Ethnicity & Gender

‘A Stitch in Time’ Exhibition

Ethnicity & Gender

Since its inception, women and immigrants have been vital to the development of the garment industry. Until the 1940s, the industry had absorbed Jewish, Ukrainian and other eastern European immigrants. Entering into the 1950s women made up 80% of the industry’s total work force, and that percentage remained unchanged in the 1980s. In 1982, there were 81 firms with 6,468 workers of whom 82% were women. Approximately 60% of these women came from China, India, Pakistan, the Philippines, and Vietnam. Some also came from Italy, Greece, and Portugal. Beginning in the 1950s, the number of Jewish garment workers decreased dramatically as the children of the early immigrants became university educated and opted for professional and semi-professional careers. A significant number of present-day factory owners are Jewish, though, and may be the second or even third generation in a family to be involved in the business.

By 2004, 94% of all sewing machine operators were women. Skilled or not, women were paid less than men, often earning below what the government had established as the minimum health and decency standard or living wage. Many of the so-called “unskilled” workers were accomplished sewers and tailors in their countries of origin, able to construct complete outfits. In Canada, however, they were introduced to an industrialized factory system that often compartmentalized the work process into single tasked, monotonous routines.

In the late 1960s, the industry worked in tandem with the provincial and federal governments to attract labourers from Italy and the Philippines to fill mostly dead-end or lowly jobs that Canadians would not accept. One of the key recruiters was Meyer Klapman of Peerless Garment, who made three trips to both Italy and the Philippines, which resulted in the hiring of 700 workers. By the late 1970s, it was estimated that about 26% of the approximately 3000 workers hired during the decade were from overseas.

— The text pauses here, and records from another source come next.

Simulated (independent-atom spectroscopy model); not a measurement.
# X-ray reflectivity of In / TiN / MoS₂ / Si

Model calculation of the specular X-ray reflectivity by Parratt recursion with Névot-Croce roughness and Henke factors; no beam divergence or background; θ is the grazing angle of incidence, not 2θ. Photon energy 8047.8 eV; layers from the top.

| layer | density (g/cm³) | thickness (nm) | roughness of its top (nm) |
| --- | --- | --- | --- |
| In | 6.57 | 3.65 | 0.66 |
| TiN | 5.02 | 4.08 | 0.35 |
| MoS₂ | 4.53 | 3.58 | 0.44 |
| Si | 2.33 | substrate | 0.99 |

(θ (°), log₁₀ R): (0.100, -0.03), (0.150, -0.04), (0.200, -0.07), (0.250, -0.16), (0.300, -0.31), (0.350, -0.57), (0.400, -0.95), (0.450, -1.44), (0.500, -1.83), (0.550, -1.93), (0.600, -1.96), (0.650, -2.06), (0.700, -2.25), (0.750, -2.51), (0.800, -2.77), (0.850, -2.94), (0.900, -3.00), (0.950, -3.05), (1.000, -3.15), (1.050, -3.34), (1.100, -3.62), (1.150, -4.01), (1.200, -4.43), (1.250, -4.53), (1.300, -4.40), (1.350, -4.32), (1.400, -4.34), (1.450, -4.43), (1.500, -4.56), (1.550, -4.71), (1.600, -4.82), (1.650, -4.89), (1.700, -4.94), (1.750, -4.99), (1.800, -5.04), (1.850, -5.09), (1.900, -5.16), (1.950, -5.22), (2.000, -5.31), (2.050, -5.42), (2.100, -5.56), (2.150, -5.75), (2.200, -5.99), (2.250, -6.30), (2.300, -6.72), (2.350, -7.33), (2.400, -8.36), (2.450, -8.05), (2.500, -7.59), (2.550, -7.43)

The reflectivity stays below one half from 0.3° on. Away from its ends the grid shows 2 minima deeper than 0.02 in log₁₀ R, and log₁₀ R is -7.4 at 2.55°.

Government involvement was pivotal to the industry’s growth in terms of recruitment of overseas labour, productivity, and profits. Subsidies were provided to ensure a climate conducive to growth. These included grants for technology, various loans from the federal and provincial government, wage subsidies, tax shelters, import restrictions (quotas), relaxation of immigration laws, federal and provincial vocational and other training programs, provisions for cheap hydroelectric rates, and reduced or low municipal taxes.

Yet, as Annalee Lepp, David Millar, and Barbara Roberta noted in their 1987 study on Winnipeg’s garment industry “very little of these subsidies, from the public purse and therefore from taxpayers’ pockets, has trickled down to the workers. If unions or governments demand improved wages and conditions, the bosses threaten that the whole industry will run away. The old sweatshops have been replaced by modern de-skilling and speed-ups. Women, who form the bulk of the work force, have gained little in real wages over the last thirty years. They are largely confined to the low-paid jobs, easily laid off, and easily replaced by new waves of immigrants.”